Gibraltar Peak (8.2km)
This Tidbinbilla Nature Reserve walk begins at Dalsetta Car Park, which is well signposted and equipped with picnic tables and toilets.
This walk requires a good level of fitness, and the return trip takes about 2.5 hours.
A picnic table at the halfway mark is a welcome rest spot on the way to the peak, and an observation platform approximately 800 meters below the summit has a beautiful appearance.
If you choose to proceed to the very top, take care not to slip on parts of the track with little traction.
Although Canberra is blessed with close proximity to wilderness, there are plenty of bushwalks that don’t require a longer drive, and are accessible by public transportation.
Mount Ainslie’s Kokoda Track and the Lake Burley Griffin bridge-to-bridge walk are tried and tested, and both a classic destination for Canberran foot traffic.
If you’re ready to mix it up, visit another suburb to try one of these well known, somewhat less frequented, walks around the Territory.
Jerrabomberra Wetlands Walk (3.2km)
The wetlands trail is adored by bird watchers and families. If you’re entertaining visitors from overseas – whenever borders open – this is a good spot to see Australian wildlife.
In a quiet spot between Kingston Foreshore and Fyshwick, this unique ecosystem was created by Lake Burley Griffin’s construction in the 1960s.
Bring a pair of binoculars and leave the dog at home to explore this hidden gem.
One Tree Hill (8.4km)
For a certain generation, the name of this Hall trail evokes the early-2000s Chad Michael Murray drama and its belter of a theme song, Gavin DeGraw’s I Don’t Wanna Be.
This is a lovely, moderately flat two-hour round trip with very little cover – so wear a hat if it’s sunny.
The only time it presents anything remotely challenging is the final ascent up the eponymous hill itself. Can you spot the ‘one tree’?
Lake Ginninderra (7.3km)
Frequented by residents of nearby Belconnen suburbs, Lake Ginninderra’s loop track steers you through a great deal of parkland, by the Belconnen dog park, along a little bit of Ginninderra Drive, and past the tree-lined Emu Bank promenade.
Over two hours you’ll spot a wide range of swans, ducks and other water birds, while passing families, dog lovers, and other residents out enjoying the surrounds.
Popular starting points are at Townsend Place, Diddams Close, and Macdermott Place. Either do the full walk or break off as much as you can chew.

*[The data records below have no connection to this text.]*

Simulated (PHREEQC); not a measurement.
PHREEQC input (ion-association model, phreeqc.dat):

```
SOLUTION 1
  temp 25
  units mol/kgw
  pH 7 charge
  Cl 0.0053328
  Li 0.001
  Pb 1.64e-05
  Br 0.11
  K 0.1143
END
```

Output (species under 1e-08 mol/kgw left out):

A popular 2.5km loop walk can be done from Diddams Close near the Belconnen Dog Park.
Mount Taylor (3.8km)
In many ways, this is the Southside’s Mount Ainslie.
A challenging and, at times, steep summit track that’s popular with both locals going up from their backyards and people driving from across South Canberra to pull up at the Sulwood Drive carpark.
With 360-degree views at the summit spanning from the Brindabellas all the way to Gungahlin, this fantastic Woden / Tuggeranong walk is a winner.
If the summit sounds like too much for you, the gentler trails around the base create a pleasant loop.
Mulligan’s Flat Reserve Bird Walk (7.6km)
If you’re driving, park at the Forde carpark on Amy Ackman Street, then follow the signs toward the main gate into the reserve.
Once inside, the loop walk is a 6km circuit through Yellow Box-Red Gum Grassy Woodland, an endangered ecological community, that merges into the Scribbly Gum-Brittle Gum woodland.
You won’t be hard pressed to spot kangaroos, wallabies, echidnas and myriad bird life at Mulligan’s, which, along with the reserve’s gorgeous native flora and serene aura, makes it a beloved spot for so many Canberrans.
Molonglo Gorge to Blue Tiles (3km)
Located in the Kowen Forest, Molonglo Gorge provides Queanbeyan locals and visitors with a peaceful escape from the city.
The Blue Tiles Walk is a moderate walk beside the Molonglo River. Along the way, you may find some challenging sections as the trail is not frequently maintained.
There are some steep sections near the start and you may find you have to climb over some rocks, but for the most part the walk is a pleasant stroll through the bush.
To get to Molonglo Gorge, take the Sutton Road off Pialligo Avenue and turn onto the dirt road signposted as Kowen Forest and Molonglo Gorge.
The Molonglo Gorge Nature Reserve covers a 15.5km stretch of the Molonglo River, and welcomes dogs on lead. The recreation area fitted out with barbecues, picnic tables, shelters and toilets.
O’Connor Ridge (various)
There are multiple entry points to this bushland along Dryandra Street, and extensive walking tracks allow visitors to pick their own path.
Bordering Bruce Ridge and Black Mountain nature reserves, O’Connor Ridge is a 57-hectare network of trails suitable for walking or mountain biking.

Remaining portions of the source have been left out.